By Ramona Wadi
The International Criminal Court (ICC) is back on the scene, with more evidence that it gives Israel the benefit of the doubt. ICC Chief Prosecutor Fatou Bensouda’s statement last Sunday indicated that her office has monitored the demonstrations in Gaza which have resulted in Israel killing over 30 Palestinians and wounding more than 2,000 others.
However, Bensouda’s cautious tone was obvious:
“Violence against civilians – in a situation such as the one prevailing in Gaza – could constitute crimes under the Rome Statute of the International Criminal Court.”
Giving Israel the benefit of the doubt, she added that the preliminary examination being conducted by her office “is not an investigation” and emphasized that the ICC will “continue to closely watch the situation and will record any instance of incitement or resort to unlawful force.”
There is little doubt that the ICC, like other international institutions, is competent in recording human rights violations. This is, after all, their lifeline. What happens with the evidence is another story, though, and one that has been repeated to the point of perfection.
Besides Israel’s refusal to allow proper investigations to take place, there is also the context of the organizations themselves and their dependence upon the violation of human rights, which has created a vile cycle of abuse to the point of rendering humanity subjugated to the organizations’ bestowal of impunity upon the perpetrators.
On Monday, Likud Spokesman Eli Hazan declared on a television program that all 30,000 Palestinians demonstrating are legitimate targets for Israeli snipers on the borders. The statement is evidence of premeditated intent to murder and injure Palestinians who are within their right to reclaim their return to historic Palestine.
According to the Jerusalem Post, Israeli Defence Minister Avigdor Lieberman has also called for human rights group B’Tselem to be investigated for calling upon soldiers to disobey illegal government orders to fire on Palestinian protesters.

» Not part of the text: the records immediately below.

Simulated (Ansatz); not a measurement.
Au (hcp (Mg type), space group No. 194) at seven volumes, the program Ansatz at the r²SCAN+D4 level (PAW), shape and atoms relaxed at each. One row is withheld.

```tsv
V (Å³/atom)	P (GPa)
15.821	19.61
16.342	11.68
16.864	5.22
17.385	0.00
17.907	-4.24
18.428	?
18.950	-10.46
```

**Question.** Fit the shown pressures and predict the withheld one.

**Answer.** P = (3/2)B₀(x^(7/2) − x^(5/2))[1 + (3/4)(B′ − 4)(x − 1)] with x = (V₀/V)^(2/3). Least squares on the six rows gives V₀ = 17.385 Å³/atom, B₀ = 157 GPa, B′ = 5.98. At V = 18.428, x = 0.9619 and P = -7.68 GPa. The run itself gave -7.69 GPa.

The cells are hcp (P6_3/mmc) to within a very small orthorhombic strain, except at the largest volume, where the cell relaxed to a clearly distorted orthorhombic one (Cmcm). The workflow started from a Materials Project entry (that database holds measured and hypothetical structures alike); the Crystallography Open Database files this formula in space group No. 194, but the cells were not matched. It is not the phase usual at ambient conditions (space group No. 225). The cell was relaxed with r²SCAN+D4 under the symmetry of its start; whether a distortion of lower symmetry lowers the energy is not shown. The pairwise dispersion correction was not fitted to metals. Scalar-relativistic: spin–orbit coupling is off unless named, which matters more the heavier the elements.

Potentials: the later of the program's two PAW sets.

Like other shows of violence which put Israel under the spotlight and trigger a wave of support for Palestinians — that usually dwindles until the next planned aggression — the Great March of Return’s intent has been obscured by Israel’s appropriation of terminology to legitimize its theft of Palestinian territory. Hence, the emphasis upon “borders”, which in turn elicits rhetoric such as “both sides” in official comments; both examples are used as foundations for mainstream media
Taking such wilfully inaccurate simplifications further, there is another discrepancy which provides Israel with the impunity it needs to sustain its colonial existence and violence. The reliance upon “context” is becoming a dangerous precedent for Palestinians as the larger framework of colonialism is eliminated from the context of the violence meted out by Israel. All the ICC referred to, for example, was the “violence and deteriorating situation in the Gaza Strip.”
The Great March of Return is a direct result of the context in which Palestinians find themselves, which started with the colonization of Palestine back in 1948 and even earlier. For convenience, as well as the perpetual perpetration of human rights violations, international institutions have enshrined their preference for ignoring and obliterating the core of the context — the creation of Israel on Palestinian territory — and influenced the world to think in the same terms.
This has gone as far as a rethinking of support for Palestine, which at times fragments the struggle, with a corresponding negative effect on the ultimate aim of fulfilling the legitimate right of return. The current Israeli violence is but a part of a long colonial process which has created its own shameful history of such atrocities. That is the real context of the “violence and deteriorating situation in the Gaza Strip.” We need to challenge the ICC on this.